Each week, at the end of both the TV and Film sections in the Streaming Ratings Report, I nominate “Dogs Not Barking” of the week, which may lead you to ask:
What is a “Dog Not Barking”?
Good question! It’s a term that I started using, inspired by a Sherlock Holmes short story, to describe how a certain type film or TV show underperforms on the streaming ratings charts.
So today, here’s a quick explainer that I can link to every time we use the term.
What is a Dog Not Barking?
In short, it’s a flop. A dud. Instead of a hit, it’s a miss. Basically, it’s any streaming TV show or movie that didn’t do well.
As long as Hollywood has been making movies or TV shows, there’ve been TV shows and movies TV shows that fail. As far as streaming ratings go, we call them “Dogs Not Barking”.
But It’s More Complicated Than That (Because Everything In Streaming Is)
In the before times—think pre-2013—TV ratings were pretty simple. Each week, Nielsen just told you how many people watched every TV show and movie that aired on broadcast and cable each week. How well did a movie or TV show do? Just look at the ratings! You didn’t need the Entertainment Strategy Guy to explain it to you. If you followed the ratings each week—as almost everyone in town did—you had a good sense of what was popular and what wasn’t.
And that’s mostly the case for broadcast and cable television to this day. Take, for example, this headline:
Wow, that’s pretty straightforward: we know the ratings for every network show. What didn’t work on broadcast? Just scroll down to the bottom of this list to see for yourself.
The problem with streaming ratings is that they don’t have the same level of comprehensiveness as broadcast ratings. Nielsen (per agreements with the streamers) only releases the top thirty TV shows (licensed and original) and films each week. (This, of course, doesn’t mean that there are no ratings…just less of them.)
If a TV show or film falls outside of the top thirty, who knows how well it did?
That lack of knowing is the problem. In the absence of data, though, we don’t assume the worst. (By we, I mean the collective media ecosystem.) Instead, if a show debuts and fails to chart, we just don’t notice it.
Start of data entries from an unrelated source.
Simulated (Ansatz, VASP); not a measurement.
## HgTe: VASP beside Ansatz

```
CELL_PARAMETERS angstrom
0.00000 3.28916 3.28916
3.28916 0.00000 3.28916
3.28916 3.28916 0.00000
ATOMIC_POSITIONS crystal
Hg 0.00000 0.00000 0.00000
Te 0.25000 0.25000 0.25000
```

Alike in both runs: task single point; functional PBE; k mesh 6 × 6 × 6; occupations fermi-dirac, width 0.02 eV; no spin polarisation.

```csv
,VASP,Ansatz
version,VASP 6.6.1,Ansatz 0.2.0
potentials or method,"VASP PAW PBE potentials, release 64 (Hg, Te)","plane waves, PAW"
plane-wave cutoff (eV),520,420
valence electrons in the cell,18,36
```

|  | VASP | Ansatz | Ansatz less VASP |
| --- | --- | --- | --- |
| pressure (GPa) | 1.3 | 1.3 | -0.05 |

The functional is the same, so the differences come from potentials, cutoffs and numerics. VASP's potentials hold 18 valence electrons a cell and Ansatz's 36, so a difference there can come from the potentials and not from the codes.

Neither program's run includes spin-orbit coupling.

In “The Adventure of Silver Blaze” Sherlock Holmes investigates the theft of a race horse and the murder of its owner and has this exchange with a detective:
Gregory (Scotland Yard detective): Is there any other point to which you would wish to draw my attention?
Holmes: To the curious incident of the dog in the night-time.
Gregory: The dog did nothing in the night-time.
Holmes: That was the curious incident.
These “Dogs Not Barking” are an important part of the streaming ratings story each week. It’s not what happened, but what didn’t happen: every week, shows miss the ratings. This adds up to dozens and dozens of TV shows every year. By process of elimination, like Sherlock Holmes deducing that something is wrong, we know that these shows didn’t do well.
Which means they’re flops. Bombs. Duds. Misses.
We call them “Dogs Not Barking” or DNBs for short.
And some of these shows are huge, so we track the biggest misses. At the end of the year, we nominate the “Dogs Not Barking” of the Year.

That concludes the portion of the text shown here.